Consider using Asymmetric Numeral Systems for entropy coding instead of Huffman

GoogleCodeExporter commented 9 years ago

ANS has compression performance similar to range coding and speed as fast or 
faster than huffman.

There's an implementation of it here:
https://github.com/Cyan4973/FiniteStateEntropy

described in blog posts:
http://fastcompression.blogspot.ca/2013/12/finite-state-entropy-new-breed-of.htm
l

http://fastcompression.blogspot.ca/2013/12/zhuff-v09-or-first-fse-application.ht
ml

Original issue reported on code.google.com by jrmui...@gmail.com on 3 Jan 2014 at 2:21

GoogleCodeExporter commented 9 years ago

Thank you for this interesting suggestion.

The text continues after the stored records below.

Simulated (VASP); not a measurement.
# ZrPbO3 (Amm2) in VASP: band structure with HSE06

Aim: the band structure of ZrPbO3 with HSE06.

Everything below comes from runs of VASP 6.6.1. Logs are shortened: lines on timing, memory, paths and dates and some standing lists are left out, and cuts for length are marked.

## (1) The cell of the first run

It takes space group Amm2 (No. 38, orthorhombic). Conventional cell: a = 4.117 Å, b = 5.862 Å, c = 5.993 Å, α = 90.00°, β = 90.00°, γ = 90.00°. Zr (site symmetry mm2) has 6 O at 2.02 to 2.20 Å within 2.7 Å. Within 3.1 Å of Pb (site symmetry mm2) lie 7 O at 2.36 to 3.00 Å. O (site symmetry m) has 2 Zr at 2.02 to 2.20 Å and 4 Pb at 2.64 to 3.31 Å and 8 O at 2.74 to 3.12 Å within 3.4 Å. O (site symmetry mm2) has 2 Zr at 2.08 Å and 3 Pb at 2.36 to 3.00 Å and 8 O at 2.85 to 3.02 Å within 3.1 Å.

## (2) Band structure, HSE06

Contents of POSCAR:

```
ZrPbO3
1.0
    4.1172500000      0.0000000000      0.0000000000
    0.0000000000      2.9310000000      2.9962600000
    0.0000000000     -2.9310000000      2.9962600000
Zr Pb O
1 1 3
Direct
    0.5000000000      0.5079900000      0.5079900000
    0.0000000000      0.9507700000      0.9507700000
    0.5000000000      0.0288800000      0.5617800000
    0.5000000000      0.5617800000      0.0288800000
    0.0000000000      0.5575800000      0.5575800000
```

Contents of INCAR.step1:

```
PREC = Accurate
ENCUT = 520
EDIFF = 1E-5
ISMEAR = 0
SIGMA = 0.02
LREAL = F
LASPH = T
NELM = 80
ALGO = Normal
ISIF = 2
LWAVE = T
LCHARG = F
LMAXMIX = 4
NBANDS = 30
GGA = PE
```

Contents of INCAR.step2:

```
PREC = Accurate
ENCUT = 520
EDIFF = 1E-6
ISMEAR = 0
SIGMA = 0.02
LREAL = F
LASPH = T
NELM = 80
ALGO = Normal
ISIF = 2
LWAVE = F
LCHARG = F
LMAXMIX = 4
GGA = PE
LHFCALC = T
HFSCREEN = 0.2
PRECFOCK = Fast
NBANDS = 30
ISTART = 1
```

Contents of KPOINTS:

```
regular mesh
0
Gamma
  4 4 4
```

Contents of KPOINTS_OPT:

We already computed the sum of all the fractional bits lost with Huffman 
coding, and it was 0.8% of the total compressed corpus size. We believe that 
this is the maximum that we can win by simply switching from Huffman to 
arithmetic coding.

We will study this possibility and report back with our findings.

Original comment by szaba...@google.com on 6 Jan 2014 at 4:23

GoogleCodeExporter commented 9 years ago

We implemented an ANS based entropy coder and used it to replace the Huffman 
coder in Brotli.

The compression ratio and decoding speed results are summarized in the attached 
study.

Based on that, we concluded that for the specific use-case in Brotli, the 
Huffman coder performs better than an ANS based entropy coder.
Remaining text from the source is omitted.